North says that there are only three ways to settle the issue of legal plunder:

  1. The few plunder the many.
  2. Everybody plunders everybody.
  3. Nobody plunders anybody.

According to God’s Word, the solution should be quite obvious.

North applies these biblical principles to twenty-one different economic fallacies of government intervention, from the myth that wars stimulate economies to John Maynard Keynes’ view that saving is a cause of reduced consumption.

Christian Economics in One Lesson is a book that I have long waited for, as it presents economic issues from a truly biblical perspective without falling into the trap of adding a great dose of Marxism in order to be politically correct and pleasing to the Left. On the other hand, while biblical economic outcomes are more often than not in line with their outcomes, North doesn’t cater to humanist libertarians either. That’s why Hazlitt’s Economics in One Lesson had to be rewritten, in order to be built upon a biblical-moral foundation instead of on one of economic pragmatism. While Marxists decidedly argue contrary to biblical ethics, humanist libertarians, according to North, seek to avoid moral arguments altogether.

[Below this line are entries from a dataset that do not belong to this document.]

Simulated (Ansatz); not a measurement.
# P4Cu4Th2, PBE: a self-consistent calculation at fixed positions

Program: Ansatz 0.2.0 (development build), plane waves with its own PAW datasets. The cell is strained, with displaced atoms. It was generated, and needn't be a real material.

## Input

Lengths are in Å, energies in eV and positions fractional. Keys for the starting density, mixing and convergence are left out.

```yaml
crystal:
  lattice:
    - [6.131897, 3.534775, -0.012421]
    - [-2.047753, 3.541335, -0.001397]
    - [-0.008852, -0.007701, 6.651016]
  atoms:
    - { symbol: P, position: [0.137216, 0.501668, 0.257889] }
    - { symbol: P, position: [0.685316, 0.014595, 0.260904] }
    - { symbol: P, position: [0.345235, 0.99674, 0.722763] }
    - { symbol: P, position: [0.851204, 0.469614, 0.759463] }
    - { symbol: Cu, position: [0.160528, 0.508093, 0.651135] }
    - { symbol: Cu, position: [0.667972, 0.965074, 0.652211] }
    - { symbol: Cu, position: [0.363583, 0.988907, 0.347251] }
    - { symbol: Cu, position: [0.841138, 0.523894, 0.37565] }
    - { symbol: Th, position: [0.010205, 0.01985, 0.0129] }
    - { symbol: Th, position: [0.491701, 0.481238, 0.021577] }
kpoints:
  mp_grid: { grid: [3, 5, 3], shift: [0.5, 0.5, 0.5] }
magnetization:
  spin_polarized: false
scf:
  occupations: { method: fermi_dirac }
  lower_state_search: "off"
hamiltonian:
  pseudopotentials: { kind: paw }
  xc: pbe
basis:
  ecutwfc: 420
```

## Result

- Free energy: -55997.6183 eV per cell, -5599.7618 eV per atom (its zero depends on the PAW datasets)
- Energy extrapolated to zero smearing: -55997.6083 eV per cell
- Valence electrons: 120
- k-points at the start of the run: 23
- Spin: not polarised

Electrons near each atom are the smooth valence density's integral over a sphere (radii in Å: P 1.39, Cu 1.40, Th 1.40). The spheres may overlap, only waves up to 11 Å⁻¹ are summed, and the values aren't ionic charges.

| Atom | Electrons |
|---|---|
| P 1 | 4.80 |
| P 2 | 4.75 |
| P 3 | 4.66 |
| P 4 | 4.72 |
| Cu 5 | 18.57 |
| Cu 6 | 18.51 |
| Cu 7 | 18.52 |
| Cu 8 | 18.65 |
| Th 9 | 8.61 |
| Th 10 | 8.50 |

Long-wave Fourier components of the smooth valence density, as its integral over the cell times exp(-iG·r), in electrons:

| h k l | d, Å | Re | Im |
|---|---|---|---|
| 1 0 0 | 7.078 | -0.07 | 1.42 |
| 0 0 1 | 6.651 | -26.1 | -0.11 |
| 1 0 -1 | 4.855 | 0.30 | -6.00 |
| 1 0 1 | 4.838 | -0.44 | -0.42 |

One thing that North can never be accused of is being a people-pleaser. He goes where the (first exegetical, then economic) facts lead him, without paying much attention to the sensitivities of certain reader-groups. He actually does what many “worldview champions” only pay lip service to: he uncompromisingly and consistently applies God’s Word to the field of economics. Whether he hits the political and economic preferences of all his readers remains to be seen, but North’s clear allegiance is the uncompromising application of God’s Word rather than the applause of the sometimes biblically-inconsistent, ivory-tower transformationalist crowd.

On the critical side, what I found most detrimental in working through North’s book is less a content issue than a didactic concern. While I appreciate the consistent application of God’s covenantal structure to our thinking, I found that the structuring of every single economic issue according to Sutton’s five-point covenant model seemed a little forced and not conducive to clarity. I also found that at times North could have been clearer in explaining some issues for people without prior economic knowledge. For example, on page 71 he uses the concept of “marginal output” without any definition or explanation in prior chapters. At times, he describes the owner of property as the “highest bidder” thereof. Although economists clearly understand what that means, a person without prior knowledge might struggle with such concepts. Furthermore, the first thirty pages are repetitive to an extent that readers might get confused on whether new material is being introduced or old material reiterated.

In summary, I have to say that this work is highly important as it provides a consistently biblical approach to economics. While there is, in my view, some problem on the didactic side of things, the strengths of this book far outweigh its weaknesses. I strongly recommend it for all sorts of Christian economic educational contexts, for Sunday schools, for homeschoolers, and for the interested Christian who wants to be a responsible citizen and an obedient child of God in all areas of life.